AWS: Having Issues in Your Infrastructure? It Might Be Your ELBs

Over the the course of 2015 (and the first part of 2016) I was lucky enough to support a reasonably major API service located within AWS. It was a fairly heavily utilised service (approximately 1700 requests/second) and depended to a large extent on Amazon's Elastic Load Balancers. As time progressed and the amount of traffic to the service increased, we started seeing strange and apparently random errors appearing as 4xx and 5xx at the ELBs, which appeared to be emanating from both the ELB itself and the backend servers.

Many calls were submitted to the developers over the course of 6 months to request them to re-analyse their code and come up with a solution to these issues, however nothing was forthcoming. The Ops team (including myself) started to go through our infrastructure one element at a time to try and identify why this was happening, we scaled out much more than was actually necessary to try and alleviate the problems, but still we were seeing errors. The support calls into AWS started to increase every time we highlighted a problem and it got to a point where we couldn't add or remove instances to the ELB without errors occurring. Things were not looking good.

Then one day a conversation between myself and an AWS support representative led me to have a look at a particular latency graph. I've published it below;

Maximum Latency Metric

On an standard day, I would normally look at the 'Average' or 'Sum' metrics of the graphs to see the latency of the incoming traffic and make sure our customers were getting a low response time, but when I switched to using the 'Maximum' metric, it was immediately obvious what was wrong. The graph shows a plateau at a certain value on the Y axis (it's hard to see the value on the screenshot, but it is at 120 seconds.) What was this value? Well, the answer had been there all along but we hadn't even looked at it before that point because we all thought it was a code problem.

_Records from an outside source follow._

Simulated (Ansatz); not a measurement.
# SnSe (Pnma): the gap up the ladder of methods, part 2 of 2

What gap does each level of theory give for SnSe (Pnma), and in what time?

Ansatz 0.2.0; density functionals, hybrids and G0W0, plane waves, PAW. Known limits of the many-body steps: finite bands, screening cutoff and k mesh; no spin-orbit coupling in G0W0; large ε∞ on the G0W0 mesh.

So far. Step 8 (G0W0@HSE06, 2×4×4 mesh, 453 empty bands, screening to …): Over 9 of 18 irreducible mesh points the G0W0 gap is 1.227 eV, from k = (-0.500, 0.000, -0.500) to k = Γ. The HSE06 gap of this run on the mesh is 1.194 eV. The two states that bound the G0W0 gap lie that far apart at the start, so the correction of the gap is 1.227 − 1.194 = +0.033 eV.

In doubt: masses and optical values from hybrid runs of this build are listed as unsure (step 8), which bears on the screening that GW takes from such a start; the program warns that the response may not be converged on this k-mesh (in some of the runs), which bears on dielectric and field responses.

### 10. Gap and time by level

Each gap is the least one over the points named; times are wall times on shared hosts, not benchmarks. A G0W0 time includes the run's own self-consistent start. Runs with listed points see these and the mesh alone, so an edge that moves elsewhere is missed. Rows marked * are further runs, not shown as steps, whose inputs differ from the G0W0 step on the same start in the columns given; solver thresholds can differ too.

The core of the issue was based around an incorrectly configured parameter of the ELB known as the 'Idle Connection Timeout', and in our ELBs they were set to 120 seconds. This setting dictates how long a connection is open from the client to the ELB and from the ELB to any attached backend servers, it is also used by the ELB to manage TCP connections behind the scenes, so it's fairly important to get this value right. This value will kick in if no data has been detected over the connection after the timeout expires, and if this happens, the ELB assumes the connection is finished and closes the connection. Now, in practical terms this means that if a process takes a long time to complete on the backend server, and nothing has responded back to the ELB within this idle time, the connection will close. If this happens repeatedly, your graph of Maximum Latency will look like the one shown above. To add a bit more complexity to the whole thing, there is also a timeout value on the backend HTTP server (regardless of whether that is Apache httpd, Nginx or IIS) which will also come into play to affect the overall performance.

So now we were in a situation where we had found the issue, we knew why it was happening, we just had to fix it.

In a basic ELB/Backend Server scenario, fixing the issue is fairly simple, with both timeout settings being altered as shown in the diagram below;


In this situation, we just have to make sure that timeout on the Backend EC2 Server is set higher than the timeout of the ELB. This means that it is the ELB which terminates any long running requests, not the server, and therefore we allow the ELB to manage the TCP connections correctly and everything is great. :-)

(Incidentally, the best way to start working out the timeouts in this situation would be to first determine what the timeout should be on the Backend Server and then move forward to the ELB. As an example, let's say that it takes your application 190 seconds (at most) to process the requests. To allow for some extra room, we would put the idle timeout of the App Server at 200 seconds. The ELB sitting in front of this has to be less than this timeout to ensure that your App Server does not close the connection before the ELB does, which would cause HTTP 504 errors to be generated.)

Of course in our particular configuration, we had multiple ELBs and Servers in series i.e. a Public ELB server, connecting to Proxy Server which in turn connects to an Internal ELB which has App Servers attached. A bit like this;


The solution to setting the timeouts here is to use the same principle as before i.e. choose a higher timeout on the Server than the ELB, but also remember that the Public ELB timeout must be greater than the Application Server, so that it does not close the connection before the Application Server can finish processing the request... 210 seconds for the Public ELB is fine. Finally, the Proxy Server timeout would need to be greater than the Public ELB timeout for the same reason as the Application Server needs a greater timeout than the Internal ELB.

In both scenarios, correctly and incorrectly configured timeout settings, you will see an HTTP 504 error generated when the time out occurs, but the difference is that having the ELB idle timeout lower, allows the ELB to close the connection instead of the backend. This is important because the ELB pre-opens connections to the backend and maintains them for the period of the idle timeout. This ultimately reduces the TCP handshake overhead as ELB forwards the request using this pre-opened connection.

To summarise the correct timeout settings;

  • Internal ELB Timeout < Application Server Timeout 
  • Reverse Proxy Timeout > Internal ELB Timeout 
  • Public ELB Timeout < Reverse Proxy Timeout 
  • Public ELB Timeout > Application Server Timeout 
Anyway, to cut an exceptionally long story short, by altering the timeout values using the methods shown above, we were able to fix all of the issues that were occurring within our infrastructure and the Developers breathed a huge sigh of relief! So, by way of a moral to this story, and if you take nothing else from it, remember these two things;
  • If you see spurious and seemingly random 4xx and 5xx at the ELB, don't necessarily assume it's something wrong with the code, it might be the ELB incorrectly configured. 
  • When using an ELB, there is a fair chance that the default Idle Connection Timeout value is not what you should be using.